If the ability to spend bitcoins and therefore bitcoins depend on/correspond to private keys, how can fractions of coins exist? Can the key be split up? How are fractional transactions signed versus integer transactions? I am not asking what the subdivisions of bitcoin are or how it can be further subdivided.
3 Answers
The analogy of "coins" as individual objects that can be handled is misleading. The atomic unit in Bitcoin is a satoshi, but satoshis are not handled individually, rather in each transaction it is specified how many satoshis (as an integer variable) move from where to where. The total number of satoshis in the input must be at least as great as in the output, and all the inputs must be digitally signed by the owners.
The private key is what allows you to prove ownership of given outputs. The way it is used for signatures doesn't really depend on how many different outputs you have and what is the value of each.
There isn't even a meaningful concept of "a bitcoin" in the software, a bitcoin is just shorthand for 100,000,000 satoshis.
Bitcoin doesn't use the concept of "balances" it uses transactions. A transaction consists of inputs and outputs.
The transaction amount is the total of all inputs. Each input in a transaction is spent in its entirety during the transaction. And the outputs can total any amount up to the total transaction amount. Any amount remaining (inputs - outputs) goes to the miner as a fee.
So a transaction might look like:
INPUTS:
25 BTC
50 BTC
OUTPUTS
40.2 BTC
34.7 BTC
So the 75 BTC total inputs, less 74.9 BTC total outputs means 0.1 BTC goes to the miner.
Now, at the protocol level, the 25 BTC amount is really 2,500,000,000 because each 1 BTC is actually 100,000,000 Satoshis.
So the 34.7 BTC output was really the number 3,470,000,000.
So there are no fractions. These are all integers.
When the client displays these numbers, it shows them in whatever units the client is configured to use (BTC, mBTC, uBTC).
The private keys you mention is nothing but "permission" to make changes to the P2P General Ledger known as the bitcoin network. A "Bitcoin" really doesn't exist, rather a Bitcoin is just an entry in the GL, with a deposit into your "public key" (aka account).

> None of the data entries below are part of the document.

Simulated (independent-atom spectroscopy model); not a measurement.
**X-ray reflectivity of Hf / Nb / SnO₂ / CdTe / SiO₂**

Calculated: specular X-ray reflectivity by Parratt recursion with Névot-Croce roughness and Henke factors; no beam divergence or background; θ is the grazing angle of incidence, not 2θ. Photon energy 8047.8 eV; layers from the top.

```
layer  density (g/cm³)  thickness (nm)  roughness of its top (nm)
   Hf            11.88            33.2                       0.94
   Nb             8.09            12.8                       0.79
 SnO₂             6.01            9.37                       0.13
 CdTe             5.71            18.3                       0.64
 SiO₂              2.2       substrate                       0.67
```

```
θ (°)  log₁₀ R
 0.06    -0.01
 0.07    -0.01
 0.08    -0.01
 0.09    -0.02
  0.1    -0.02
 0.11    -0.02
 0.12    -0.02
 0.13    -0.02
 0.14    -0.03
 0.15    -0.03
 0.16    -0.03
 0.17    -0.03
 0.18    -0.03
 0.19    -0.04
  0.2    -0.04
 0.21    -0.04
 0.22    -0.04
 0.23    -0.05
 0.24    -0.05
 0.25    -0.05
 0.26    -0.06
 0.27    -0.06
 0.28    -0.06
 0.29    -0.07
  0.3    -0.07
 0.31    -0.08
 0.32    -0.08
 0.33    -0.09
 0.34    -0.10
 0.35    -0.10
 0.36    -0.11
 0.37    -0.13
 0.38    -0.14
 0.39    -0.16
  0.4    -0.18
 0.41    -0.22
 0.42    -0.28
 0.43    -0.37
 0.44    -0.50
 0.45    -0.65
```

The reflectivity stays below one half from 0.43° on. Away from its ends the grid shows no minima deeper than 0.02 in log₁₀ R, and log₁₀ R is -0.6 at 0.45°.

When money is added to your account, someone else (the spender) signs the transaction and dedicates the funds to your public key. When they do this, they use their private key to create a "spend entry" and assign a number (or fraction thereof) to you.
So think of the key as "permission to spend the account, or subtract any decimal value up to eight (0.00000000 BTC) decimal places". If you lose this private key, you lose the ability to spend the money and it's lost forever. If someone hacks your computer, or steals your key, they have permission to spend your coins.